ALASTAIR Cook scored just eight but Tom Westley and Ravi Bopara both hit superbly-paced half-centuries as Essex Eagles completed an impressive six-wicket NatWest T20 Blast victory against Surrey in front of a 20,000 crowd at the Kia Oval.

Westley hit 55 from 41 balls, with a six and seven fours, and Bopara a 48-ball 57 with five fours and Essex went on to overhaul Surrey’s 169 for eight with four balls to spare.

Ryan ten Doeschate, with 13 not out, and James Foster, who swung his first ball for six, off Moises Henriques and then hit the winning four in a seven-ball unbeaten 18, made sure Essex got over the finishing line with a flourish after a third wicket stand of 115 in 14 overs between Westley and Bopara that was a masterclass of controlled batting.

For 42 successive deliveries, from the ninth to the 16th over, they did not allow one single dot ball and, after coming together at 24 for two, they made a tough chase look easy.

Ten Doeschate also pulled Henriques for six in an 18th over that cost 15 runs.

Essex, who needed 30 from the last three overs after Westley had been bowled behind his legs by Matt Dunn and Bopara had been brilliantly caught by a diving Kumar Sangakkara at long off, required just five by the time Azhar Mahmood ran in to start the final over, and Foster cut his second ball to the cover ropes to seal the win at 170 for four.

It was a victory that Essex badly needed, because they had begun the game on the bottom of the South Group table with four defeats from their first five matches.

Surrey, for whom this was a third loss in four games, only got as many as they did because Zafar Ansari swung four sixes in an eye-catching 39 not out from only 16 balls in the closing overs of their innings.

Before Ansari’s late assault, only Sangakkara with 58 from 38 balls, with a six and eight fours, took the attack to the Essex bowlers with any real vigour.

Cook’s highest T20 score, in just 32 matches of short form cricket, came against Surrey at the Oval in June 2009, when he hit an unbeaten 100 from 57 balls, but here England’s Test captain managed only one boundary, a beautifully-struck extra cover drive for four off Matt Dunn, before hoicking the same bowler to Tom Curran at deep mid wicket in the third over.

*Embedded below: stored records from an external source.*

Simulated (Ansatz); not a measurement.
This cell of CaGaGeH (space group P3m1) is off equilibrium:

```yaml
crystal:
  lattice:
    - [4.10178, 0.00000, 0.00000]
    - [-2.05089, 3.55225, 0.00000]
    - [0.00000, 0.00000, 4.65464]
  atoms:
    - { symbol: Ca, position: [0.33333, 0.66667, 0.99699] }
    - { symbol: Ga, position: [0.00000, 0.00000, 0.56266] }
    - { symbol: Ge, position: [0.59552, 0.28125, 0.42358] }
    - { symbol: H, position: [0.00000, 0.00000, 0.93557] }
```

Jesse Ryder had already gone by then, smashing Dunn for four and six off the fourth and fifth balls of the Essex reply but then missing an attempted carve into the offside from the next ball and being bowled for 11.

But Westley and Bopara were more than equal to the challenge and Dunn’s 3 for 34 was ultimately in vain.

Surrey’s innings got off to a poor start with Steven Davies bowled for a first ball duck by a fine off break from Westley.

That was only the second ball of the match and worse was to follow for the home side when Jason Roy, on 9, mis-hit the nagging seam of David Masters straight to Cook at mid off in the fourth over.

Roy, selected earlier this week for England’s one-day international squad for the upcoming series against New Zealand, has now scored just 22 runs in four T20 knocks this season.

Last year, the 24-year-old was the competition’s leading run-scorer with 677 runs at an average of 48.35, with nine scores of 50 or more.

Sangakkara hit Graham Napier straight for six in the fifth over, delighting the huge crowd by taking fours from the next two deliveries as well with a short-arm jab of a stroke through mid wicket and then a resounding pull.

Australian all-rounder Henriques helped Sangakkara to add 57 in six overs for the third wicket, driving Shaun Tait for a superb straight six and then swinging Westley for another maximum.

On 22, however, Henriques was bowled by Bopara, the pick of the Essex bowlers with 3 for 18 off his four overs of canny medium pace.

Bopara also bowled Azhar Mahmood for 20, soon after Gary Wilson had been well held low down by Napier at third man for a duck off Tait and Sangakkara’s fine innings had been ended by a catch on the deep square leg boundary by Ten Doeschate off Westley.

At 120 for six in the 16th over, Surrey looked to be underachieving significantly with the bat but Ansari drove Westley for six, pulled Tait for four and then, despite the loss of James Burke to Tait in the 18th over, launched his 19th over assault on Napier to haul his side up to a total they could at least try to defend.